SEQUENTIAL K-NEAREST NEIGHBOR PATTERN RECOGNITION FOR USABLE SPEECH CLASSIFICATION (WedAmOR6)
Author(s) :
Jashmin Shah (SPEECH PROCESSING LAB, TEMPLE UNIVERSITY, USA)
Brett Smolenski (SPEECH PROCESSING LAB, TEMPLE UNIVERSITY, USA)
Robert Yantorno (SPEECH PROCESSING LAB, TEMPLE UNIVERSITY, USA)
Ananth Iyer (THE PENNSYLVANIA STATE UNIVERSITY, USA)
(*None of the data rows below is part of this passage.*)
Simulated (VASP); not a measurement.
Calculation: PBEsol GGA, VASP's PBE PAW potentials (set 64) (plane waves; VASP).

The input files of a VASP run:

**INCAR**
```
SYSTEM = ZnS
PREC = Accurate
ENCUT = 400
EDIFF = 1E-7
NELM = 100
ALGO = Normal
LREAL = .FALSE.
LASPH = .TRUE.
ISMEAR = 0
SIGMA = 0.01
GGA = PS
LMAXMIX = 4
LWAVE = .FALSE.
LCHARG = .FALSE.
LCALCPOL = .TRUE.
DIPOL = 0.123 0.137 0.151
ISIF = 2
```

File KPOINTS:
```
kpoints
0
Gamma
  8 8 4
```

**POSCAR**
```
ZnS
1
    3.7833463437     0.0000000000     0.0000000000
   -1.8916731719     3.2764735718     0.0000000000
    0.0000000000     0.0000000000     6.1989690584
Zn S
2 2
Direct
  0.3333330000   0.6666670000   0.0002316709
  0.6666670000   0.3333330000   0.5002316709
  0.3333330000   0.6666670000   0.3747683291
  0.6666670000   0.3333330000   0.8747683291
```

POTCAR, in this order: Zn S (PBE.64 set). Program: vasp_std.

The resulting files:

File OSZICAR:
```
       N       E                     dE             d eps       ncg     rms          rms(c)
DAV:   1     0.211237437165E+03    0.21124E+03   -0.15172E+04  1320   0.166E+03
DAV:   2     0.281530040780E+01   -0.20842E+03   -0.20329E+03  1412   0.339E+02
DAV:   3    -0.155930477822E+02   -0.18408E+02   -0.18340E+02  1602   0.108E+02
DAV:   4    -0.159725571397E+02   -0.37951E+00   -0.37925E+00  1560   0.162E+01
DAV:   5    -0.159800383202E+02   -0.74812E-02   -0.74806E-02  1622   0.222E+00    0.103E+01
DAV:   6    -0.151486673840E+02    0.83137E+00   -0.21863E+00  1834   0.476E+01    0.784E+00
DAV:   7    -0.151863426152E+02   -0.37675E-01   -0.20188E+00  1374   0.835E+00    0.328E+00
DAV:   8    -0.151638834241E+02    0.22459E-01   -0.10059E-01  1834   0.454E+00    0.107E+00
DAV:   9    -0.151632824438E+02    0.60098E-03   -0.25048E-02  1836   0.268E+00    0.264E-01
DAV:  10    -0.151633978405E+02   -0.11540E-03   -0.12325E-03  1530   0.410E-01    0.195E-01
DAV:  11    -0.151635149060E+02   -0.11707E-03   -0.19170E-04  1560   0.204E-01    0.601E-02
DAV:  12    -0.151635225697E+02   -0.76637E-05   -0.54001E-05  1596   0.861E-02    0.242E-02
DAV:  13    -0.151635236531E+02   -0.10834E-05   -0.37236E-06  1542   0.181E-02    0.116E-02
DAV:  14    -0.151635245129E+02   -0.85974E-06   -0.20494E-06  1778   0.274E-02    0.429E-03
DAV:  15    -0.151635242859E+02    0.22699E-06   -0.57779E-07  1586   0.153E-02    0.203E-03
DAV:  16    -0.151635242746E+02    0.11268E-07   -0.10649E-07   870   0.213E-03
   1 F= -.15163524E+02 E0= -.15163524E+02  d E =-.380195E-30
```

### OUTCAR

Abstract : The accuracy of speech processing techniques degrades when operating in a co-channel environment. Co-channel speech occurs when more than one person is talking at the same time. The idea of usable speech segmentation is to identify and extract those portions of co-channel speech that are minimally degraded but still useful for speech processing application such as speaker identification. Usable speech measures are features that are extracted from the co-channel signal to distinguish between usable and unusable speech. In this paper, a new usable speech extraction technique is presented. The new method extracts features recursively and variable length segmentation is performed by making sequential decisions on the k-NN pattern classifier class assignments. This new approach is able to identify 79% of available usable speech segments with 21% false alarms and it requires lesser amount of data to make accurate decisions compared to previously presented methods.